On September 5, John Anthony Castro, a candidate for the Republican presidential nomination, filed a lawsuit in federal court in Maine, asking that the court determine whether or not former President Donald Trump is eligible under the 14th amendment. Castro already has a similar lawsuit pending in Florida. Here is the Complaint. Castro v Fellows, :23cv-335. Thanks to Shawn L. for this news.
On September 5, the California Senate passed AB 1227. It lets Santa Clara County, the most populous county in northern California, use ranked choice voting for elections for its own officers. However, the bill is still not through the legislature, because the versions passed by the Assembly and State Senate are not identical. The bill will go to a conference committee.
On September 5, the California legislature passed AB 421, a bill that would have made it more difficult for referenda and initiatives to get on the ballot. But those provisions were taken out of the bill before it passed. Now the bill simplifies the ballot when a referendum is on the ballot. A referendum is a petition to stop a new bill that the legislature had recently passed. California has had the referendum since 1911. Referenda on California ballots have long been confusing, because there would inevitably be puzzlement about whether a “yes” vote means, “Repeal that new law”, or “Keep that new law.”
The bill provides that when a referendum is on the ballot, the ballot will ask the voters, “Overturn the law” or “Keep the law.”
AB 421 originally outlawed paying circulators on a per-signature basis. It also said that 5% of the signatures had to be from unpaid circulators. Those provisions were removed from the bill, probably because Governor Gavin Newsom had told the legislature that if they remained in the bill, he would veto the bill. He had previously vetoed such bills. So had his two precedessors, Governors Jerry Brown and Arnold Schwarzenegger.

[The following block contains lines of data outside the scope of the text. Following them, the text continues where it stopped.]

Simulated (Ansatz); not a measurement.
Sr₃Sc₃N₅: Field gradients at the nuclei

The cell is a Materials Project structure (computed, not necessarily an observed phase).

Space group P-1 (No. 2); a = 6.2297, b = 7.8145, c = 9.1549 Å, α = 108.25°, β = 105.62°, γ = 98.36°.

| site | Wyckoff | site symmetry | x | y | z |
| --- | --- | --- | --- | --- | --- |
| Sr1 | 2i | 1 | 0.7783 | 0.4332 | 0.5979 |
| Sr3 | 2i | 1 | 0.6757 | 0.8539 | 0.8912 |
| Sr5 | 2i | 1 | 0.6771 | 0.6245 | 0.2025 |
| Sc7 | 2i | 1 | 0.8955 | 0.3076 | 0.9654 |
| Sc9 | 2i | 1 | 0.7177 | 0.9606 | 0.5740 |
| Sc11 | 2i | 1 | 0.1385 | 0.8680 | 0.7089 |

As passed, AB 421 also gives the sponsors of a referendum more flexibility to remove their measure from the ballot, should the legislature react to the referedum petition by repealing part of the law the referendum sponsors didn’t like. And it adds a law that information about the two top financial backers of the referendum should be mentioned in the Voter’s Guide that is mailed to all California voters.
This news story says 419 North Carolina voters have already registered as members of the No Labels Party, and says that two-thirds of them are voters who had not previously been registered, or at least were not registered in North Carolina. The story then suggests that perhaps persons who wish to be registered independents are choosing “No Labels”, even though “unaffiliated” (the North Carolina government’s term for independent voters) is also listed as a choice on the voter registration form.
The U.S. Supreme Court will hear Vidal v Elster, 22-704, on November 1, Wednesday. The issue is the federal trademark law, the Lanham Act, and whether an individual should be permitted to trademark the political slogan “Trump Too Small” for use on T-shirts he sells. The Lanham Act does not permit trademarks that mention a living person without his or her permission. But the Federal Circuit had struck down that law on First Amendment grounds.
Public Citizen has filed this amicus curiae brief, which argues that the Supreme Court should rule that trademark law cannot be used to trademark political slogans. If a trademark is granted for political slogans, that restricts the ability of non-trademark holders to voice such political slogans.
If the Court writes an opinion on that point, there might be an impact on the Libertarian National Committee’s attempts to use trademark law to adjudicate intra-party disputes.
The upcoming U.S. Supreme Court opinion might also influence the outcome of Mazo v Way, the New Jersey lawsuit against the state law restricting ballot slogans on primary ballots. The New Jersey law does not allow a slogan that mentions a living individual with that individual’s permission.